Optimize BPF tail calls on x86_64 by eliminating runtime memory accesses
for max_entries and prog->bpf_func when the prog array map is known at
verification time.

The verifier now encodes three fields in the tail call instruction's imm:
  - bits 0-7:   map index in used_maps[] (max 63)
  - bits 8-15:  dynamic array flag (1 if map pointer is poisoned)
  - bits 16-31: poke table index + 1 for direct tail calls (max 1023)

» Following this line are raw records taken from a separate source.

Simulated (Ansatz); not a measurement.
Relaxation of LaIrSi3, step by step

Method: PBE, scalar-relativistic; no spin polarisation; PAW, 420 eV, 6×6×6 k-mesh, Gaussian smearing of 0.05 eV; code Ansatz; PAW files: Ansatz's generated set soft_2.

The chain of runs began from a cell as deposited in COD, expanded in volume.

For static tail calls (map known at verification time):
  - max_entries is embedded as an immediate in the comparison instruction
  - The cached target from array->ptrs[max_entries + index] is used
    directly, avoiding the prog->bpf_func dereference

For dynamic tail calls (map pointer poisoned):
  - Fall back to runtime lookup of max_entries and prog->bpf_func

This reduces cache misses and improves tail call performance for the
common case where the prog array is statically known.

Signed-off-by: Leon Hwang <leon.hwang@linux.dev>
---
 arch/x86/net/bpf_jit_comp.c | 51 +++++++++++++++++++++++++++----------
 kernel/bpf/verifier.c       | 30 ++++++++++++++++++++--
 2 files changed, 66 insertions(+), 15 deletions(-)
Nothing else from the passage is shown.